Another Super Bowl sweet treat. After deciding on the Chunky Pineapple Cupcake with Blood Orange Buttercream, I just wasn't satisfied. I needed something else. I had bought some coffee extract last week and had been craving a cupcake with coffee flavors.
So I went with a basic chocolate cupcake recipe and replaced the vanilla extract with the coffee. Simple! What better way to top off this cupcake but with a coffee buttercream and caramel...yumm!
Chocolate Coffee Cupcake:
1 stick Butter, softened
1 cup Sugar
1 teaspoon Coffee Extract
1 C. Flour
1 1/2 teaspoon Baking Powder
1/2 cup Unsweetened Cocoa Powder
1/4 teaspoon Salt
1/2 cup Milk
Preheat oven to 350
Add cupcake liners to your muffin tins
In a stand mixer on Med speed cream butter and sugar. Add eggs and coffee extract.
In a separate bowl combine the flour, baking powder, coco and salt.
Alternating with your milk, add the dry ingredients (1/2 cup at a time) to your egg mixture. Blend well.

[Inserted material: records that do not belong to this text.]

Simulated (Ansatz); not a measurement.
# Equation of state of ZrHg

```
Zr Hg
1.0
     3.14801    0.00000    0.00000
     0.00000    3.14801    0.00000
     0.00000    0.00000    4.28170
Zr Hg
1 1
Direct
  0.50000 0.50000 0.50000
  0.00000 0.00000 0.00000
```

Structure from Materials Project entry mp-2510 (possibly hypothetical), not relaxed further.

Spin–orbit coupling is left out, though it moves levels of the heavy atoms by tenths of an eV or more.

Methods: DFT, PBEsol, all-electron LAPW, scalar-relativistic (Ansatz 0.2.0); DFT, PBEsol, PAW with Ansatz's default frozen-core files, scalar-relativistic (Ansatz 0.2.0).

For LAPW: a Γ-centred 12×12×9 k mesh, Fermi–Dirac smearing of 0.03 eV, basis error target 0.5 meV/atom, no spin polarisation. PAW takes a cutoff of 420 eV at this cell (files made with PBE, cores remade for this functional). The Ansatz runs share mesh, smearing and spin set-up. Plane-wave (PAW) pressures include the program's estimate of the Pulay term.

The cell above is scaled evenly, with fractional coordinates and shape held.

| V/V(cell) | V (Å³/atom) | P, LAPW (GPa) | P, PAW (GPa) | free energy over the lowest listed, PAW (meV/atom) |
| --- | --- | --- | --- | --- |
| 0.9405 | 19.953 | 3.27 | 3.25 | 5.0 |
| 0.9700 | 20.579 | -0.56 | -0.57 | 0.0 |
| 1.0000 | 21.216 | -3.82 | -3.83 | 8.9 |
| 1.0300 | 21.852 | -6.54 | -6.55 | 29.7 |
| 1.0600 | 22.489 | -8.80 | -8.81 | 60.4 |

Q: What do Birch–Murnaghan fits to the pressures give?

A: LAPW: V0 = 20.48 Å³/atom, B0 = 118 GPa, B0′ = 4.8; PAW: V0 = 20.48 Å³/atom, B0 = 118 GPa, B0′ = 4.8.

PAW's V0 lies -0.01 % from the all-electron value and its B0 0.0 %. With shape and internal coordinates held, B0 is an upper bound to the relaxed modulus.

Fill cupcake liners 2/3 full and bake for 20 minutes or until tooth pick inserted comes out clean.
2 sticks Butter, softened
4 cups Powdered Sugar
2 tablespoons Heavy Cream
2 teaspoons Coffee Extract
In a stand mixer on low speed with the whisk attachment, (or with a hand held mixer) cream butter. Add the powdered sugar 1 cup at a time. Once incorporated add the heavy cream and coffee extract and turn mixer up to med speed and beat for another 2-3 minutes. Add more cream if too stiff or more powdered sugar if too thin, adjust measurements according to desired texture.